But former New Democrat Bob Simpson, former Liberal John van Dongen and Vicki Huntington, who has long-standing ties to the federal Conservatives, said they aren't forming a formal coalition or a new political party.
"Is there strength in numbers? Absolutely," said Simpson, who was dumped from the New Democrats after writing a report critical of former leader Carole James.
Huntington, elected in 2009 as an Independent in the Vancouver-area riding of Delta South, said B.C. politicians need to use the power of their independent voices on more occasions, but on some issues, numbers add weight.
"What I strongly feel is the opportunity to form a coalition on an issue is invaluable," she said. "Yes, if you can get a group of voices speaking to the same issue, then you do have more authority out there."
The three politicians said they plan to introduce legislation in the coming weeks to change B.C.'s fixed election date from the spring to the fall.
British Columbians are heading to the polls on May 14. After that, the next election is set for the second Tuesday in May in 2017 — May 9 to be exact — but the trio of Independents want a fall vote instead.
Simpson said a fall fixed election date ensures that year's budget is on the books and audited before politicians hit the campaign trail. He said a fall fixed election date would prevent governments from using "every fourth budget as an election platform."
The Liberals are set to table their next budget on Feb. 19.
The Liberals were not immediately available to comment on the Independents' proposals.
Opposition New Democrat House Leader John Horgan said the NDP supports changing the fixed election date to the fall.
Horgan said most recent B.C. elections have also prompted concerns about recently tabled budgets.
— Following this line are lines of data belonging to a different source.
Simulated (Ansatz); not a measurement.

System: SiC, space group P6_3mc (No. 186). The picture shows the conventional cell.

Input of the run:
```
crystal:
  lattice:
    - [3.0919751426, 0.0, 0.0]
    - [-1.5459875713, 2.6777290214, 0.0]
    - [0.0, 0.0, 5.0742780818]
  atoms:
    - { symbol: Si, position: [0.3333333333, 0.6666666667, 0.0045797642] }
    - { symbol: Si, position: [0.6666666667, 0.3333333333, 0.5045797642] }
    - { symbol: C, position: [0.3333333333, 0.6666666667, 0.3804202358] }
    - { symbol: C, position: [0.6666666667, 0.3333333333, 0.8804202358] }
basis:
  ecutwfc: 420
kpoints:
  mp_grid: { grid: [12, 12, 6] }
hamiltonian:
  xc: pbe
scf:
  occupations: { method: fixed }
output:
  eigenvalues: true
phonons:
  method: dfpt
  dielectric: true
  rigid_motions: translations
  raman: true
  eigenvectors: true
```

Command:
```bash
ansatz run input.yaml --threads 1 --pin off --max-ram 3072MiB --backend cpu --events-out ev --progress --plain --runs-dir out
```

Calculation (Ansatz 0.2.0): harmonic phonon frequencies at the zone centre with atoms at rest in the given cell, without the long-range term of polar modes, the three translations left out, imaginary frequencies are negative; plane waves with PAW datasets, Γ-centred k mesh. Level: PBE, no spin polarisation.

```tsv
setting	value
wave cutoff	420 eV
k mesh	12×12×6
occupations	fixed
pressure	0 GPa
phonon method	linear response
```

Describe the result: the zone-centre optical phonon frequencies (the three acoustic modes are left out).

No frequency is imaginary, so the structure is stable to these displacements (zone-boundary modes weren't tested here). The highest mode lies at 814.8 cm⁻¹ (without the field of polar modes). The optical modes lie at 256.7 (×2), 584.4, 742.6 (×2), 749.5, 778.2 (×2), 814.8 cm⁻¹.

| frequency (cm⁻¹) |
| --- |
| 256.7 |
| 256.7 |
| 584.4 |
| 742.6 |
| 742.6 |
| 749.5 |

"We've had successive elections, I think, from 1996 to present, and all of them have been in May, all of them have led to controversy around the numbers, whether it be in the fiscal year we're just finishing or the fiscal year we're moving forward into," said Horgan.
The 1996 election resulted in the so-called fudge-it budget scandal, in which the governing New Democrats tabled a surplus budget before the election but announced a deficit after winning a second consecutive majority.
In 2009, the governing Liberals tabled a deficit budget of almost $500 million before that year's provincial election. After being re-elected, the government said the global economic meltdown prompted a massive revenue decline that resulted in a budget deficit almost five times greater.
Van Dongen, who quit the Liberals last year to sit as a Conservative and then left that party to sit as an Independent, said the Independents will introduce a series of legislative reforms to give politicians more freedom.
He said the Independents want a secret ballot vote as opposed to the current party-influenced system when it comes to electing a speaker of the legislature, a position that acts as a referee between the parties.
The Independents want more free votes in the legislature to allow politicians to vote on issues without fear of repercussions.
And they say they will propose to reform election campaign financing to include bans on corporate and union donations and permitting only B.C. residents to donate to political parties and candidates.
Horgan said the New Democrats would support bans on corporate and union donations.
Simpson said the Independents want to ensure party leadership races are transparent and democratic, which is why they want Elections BC to run leadership contests instead of the parties themselves.
Simpson said Opposition New Democrat Leader Adrian Dix's leadership campaign saw bags of party memberships dropped at headquarters minutes before the sign-up-up deadline, and he noted a cat made its way onto the Liberal party's membership list as a supporter of Premier Christy Clark when she was running to lead that party.
B.C.'s fourth Independent representative, former Liberal John Slater, did not attend the announcement. Slater has said he will not be running in the May election.